WASHINGTON — House Republicans are pushing Democrats to accept a debt ceiling bill that limits how much money Congress is allowed to spend next year.
But achieving that goal — and making it stick — would require breaking a logjam between the two parties that has persisted for over a decade: how to divvy up spending between military and domestic priorities.
Republicans want higher defense spending and Democrats want more money for nondefense programs like health care, education and help for veterans. In recent years, the two parties struck a detente: Just increase both, and everybody gets a win.
Now, House Speaker Kevin McCarthy, R-Calif., and his conservative allies want to shatter that compact, arguing that spending is out of control. But slashing domestic funding without touching the military, as many Republicans want to do, won’t fly with Democrats.
Rep. Tom Cole, R-Okla, chair of the powerful Rules Committee, said defense spending should be spared because “it’s a very dangerous world right now.
“Look, I think threats set defense spending. Domestic priorities are wants and desires, but you don’t necessarily get everything. Defense is, to me, a very different level of commitment,” he said.
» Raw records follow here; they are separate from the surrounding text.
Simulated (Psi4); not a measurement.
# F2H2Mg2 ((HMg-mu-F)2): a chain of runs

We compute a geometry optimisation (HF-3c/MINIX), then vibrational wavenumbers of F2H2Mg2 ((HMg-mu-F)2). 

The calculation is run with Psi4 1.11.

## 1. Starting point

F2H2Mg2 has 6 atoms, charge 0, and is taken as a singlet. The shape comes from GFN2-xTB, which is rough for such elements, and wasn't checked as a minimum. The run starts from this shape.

Democrats made clear they want equal treatment between the two.
“There is certain parity between defense and nondefense” spending, said Sen. Ben Cardin, D-Md. “And that’s an issue that’s important in our caucus.”
Heading into an expected meeting between President Joe Biden and congressional leaders this week, Republican lawmakers say an agreement on “spending caps” is important in securing their support to avert a dangerous debt default.
The House-passed debt ceiling bill would slash federal spending to fiscal year 2022 levels, requiring appropriators charged with allocating government funding to cut $131 billion compared with what Congress is currently spending.
Meeting that target without cutting defense funding would require a steep 17% cut to nondefense discretionary spending.
“Democrats will not let nondefense take a disproportionate share of deep cuts. So Republicans will have to moderate their cut demands if they want to spare defense,” said Brian Reidl, a former Senate Republican policy aide who now works at the Manhattan Institute, a conservative public policy think tank.
Reidl said they may be able to avoid the dispute by freezing spending rather than making cuts, suggesting “a two-year freeze” on federal spending as one possible endgame.
Republicans have avoided specifying what they’d cut, other than suggesting they could avoid cuts to military spending. When the White House argued that the House GOP’s debt ceiling bill — with its lack of specificity on spending cuts — would mean harmful cuts to veterans’ funding in the nondefense part of the budget, GOP leaders insisted they could spare veterans from cuts, too.
Senate Majority Leader Chuck Schumer, D-N.Y., has trashed that bill as the “Default on America Act” and insisted that the debt limit and government funding be handled independently.
“This is too important for brinksmanship and reckless ultimatums,” Schumer wrote in a letter Friday. “White House staff, along with aides from my office, the Speaker’s office, Leader McConnell’s office, and Leader Jeffries’ office will continue to meet in an attempt to find a constructive way forward.”
McConnell is Senate Minority Leader Mitch McConnell, R-Ky.; Jeffries is House Majority Leader Hakeem Jeffries, D-N.Y.
Liam Donovan, a Republican lobbyist who analyzes legislative dynamics, said that both sides could agree to impose a spending cap for just one year. They could also agree on policy goals short of announcing an exact spending number. He suggested they could pair cuts with policies seen as creating “savings” and “growth.”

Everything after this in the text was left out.